RBI is likely to deliver 25bps Repo Rate cut on the 2nd of December 2014 policy review.
The last rate action by the RBI was a hike in the Repo Rate from 7.75% to 8% in its 28th January 2014 policy review. At the time of the Repo Rate hike, CPI inflation was at levels of 9.8%, the Fed has started tapering its asset purchase program, which was at USD 85 billion a month and India was heading towards a general election. RBI hiked the rates to temper inflation expectations in the face of a potential volatile economic and political situation in India.
Going into 2nd December 2014 policy review, CPI inflation is at levels of 5.52%, the Fed has stopped its asset purchase program and the country has given a strong political mandate to the Prime Minister Narendra Modi.
RBI Governor Dr. Raghuram Rajan has been steadfast in his campaign against protecting the internal value of the INR. The INR had touched record lows of Rs 68.80 against the USD in August 2013 and is now trading at levels of Rs 62, levels that were seen in January 2014 at the time of rate hike. The INR has withstood a broad USD strength that has taken up the USD index, which tracks a basket of six major currencies against the USD, by over 8%.
The country’s macro is supporting the INR. The government is committing itself to lowering the fiscal deficit to 4.1% of GDP this fiscal from 4.5% of GDP seen last fiscal. Current Account Deficit came in at 1.7% of GDP for the last fiscal and is likely to stay at around 2% of GDP in this fiscal given that trade deficit is negative 1.8% in the April- October 2014 period on a year on year basis. CPI inflation has come off sharply and with global crude oil prices down over 30% this year, key inflation and fiscal deficit drivers are weak. The government has fully passed through petrol and diesel prices to the end user and inflation is no longer suppressed by subsidized fuel though LPG and Kerosene are still subsidized. The government is making efforts to make sure that the subsidy goes to the needy and that would lower the subsidy bill further.
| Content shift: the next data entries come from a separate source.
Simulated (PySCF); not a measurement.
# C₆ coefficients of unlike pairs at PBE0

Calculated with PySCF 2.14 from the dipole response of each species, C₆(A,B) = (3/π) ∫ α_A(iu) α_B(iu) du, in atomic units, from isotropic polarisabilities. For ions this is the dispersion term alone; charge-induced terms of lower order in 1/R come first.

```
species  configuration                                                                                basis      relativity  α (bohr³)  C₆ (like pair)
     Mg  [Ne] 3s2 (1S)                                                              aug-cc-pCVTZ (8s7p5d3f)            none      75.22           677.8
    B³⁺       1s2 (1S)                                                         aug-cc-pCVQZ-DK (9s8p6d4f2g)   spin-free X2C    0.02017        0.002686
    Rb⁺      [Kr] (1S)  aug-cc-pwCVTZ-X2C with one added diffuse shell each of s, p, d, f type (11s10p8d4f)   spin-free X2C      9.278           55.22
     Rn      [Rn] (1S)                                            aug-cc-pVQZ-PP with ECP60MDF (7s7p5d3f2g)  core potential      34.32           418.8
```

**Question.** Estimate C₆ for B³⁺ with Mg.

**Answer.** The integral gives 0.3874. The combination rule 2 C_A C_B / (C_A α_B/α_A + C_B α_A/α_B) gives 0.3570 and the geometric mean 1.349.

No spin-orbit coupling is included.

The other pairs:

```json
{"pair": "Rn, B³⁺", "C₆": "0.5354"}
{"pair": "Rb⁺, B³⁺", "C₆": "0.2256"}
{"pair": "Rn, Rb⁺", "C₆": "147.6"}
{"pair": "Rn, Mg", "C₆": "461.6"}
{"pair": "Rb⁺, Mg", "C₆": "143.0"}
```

The second quarter fiscal 2014-15 GDP numbers support falling inflation expectations. Industry grew by just 2.2% in the second quarter, down from first quarter levels of 4.2%. Private and Government Final Consumption Expenditure and Gross Fixed Capital Formation have shown declining trends.
The ten year benchmark government bond, the 8.40% 2024 bond saw yields fall 8bps last week to close at 8.09% levels. The market is expecting an outside chance of a rate cut and if expectations are met, the yield on the 8.40% 2024 bond will fall to levels of 7.90%.
The long bond, the new thirty year bond auctioned last week saw the cut off come in at 8.17% levels, which is just 9bps higher than yield on the ten year bond and 2bps higher than the yield on the five year bond. The bullish cut off indicates the expectations of fall in the yield curve by the market.
OIS (Overnight Index Swaps) market saw the curve falling with one year OIS yields falling by 21bps and five year OIS yields falling by 24bps to close at levels of 7.73% and 7.10% respectively. OIS market is factoring in a series of rate cuts starting 2nd December 2014.
System liquidity stayed flat last week. System liquidity as measured by bids for Repo, Reverse Repo, Term Repo and Term Reverse Repo in the LAF (Liquidity Adjustment Facility) auctions of the RBI and drawdown from Standing Facilities (MSF or Marginal Standing Facility and Export Credit Refinance) was in deficit of Rs 689 billion last week from Rs 676 billion seen in the week previous to last. Liquidity conditions are easy structurally and RBI is conducting OMO sale auction for Rs 120 billion on the 1st of December to suck out excess liquidity.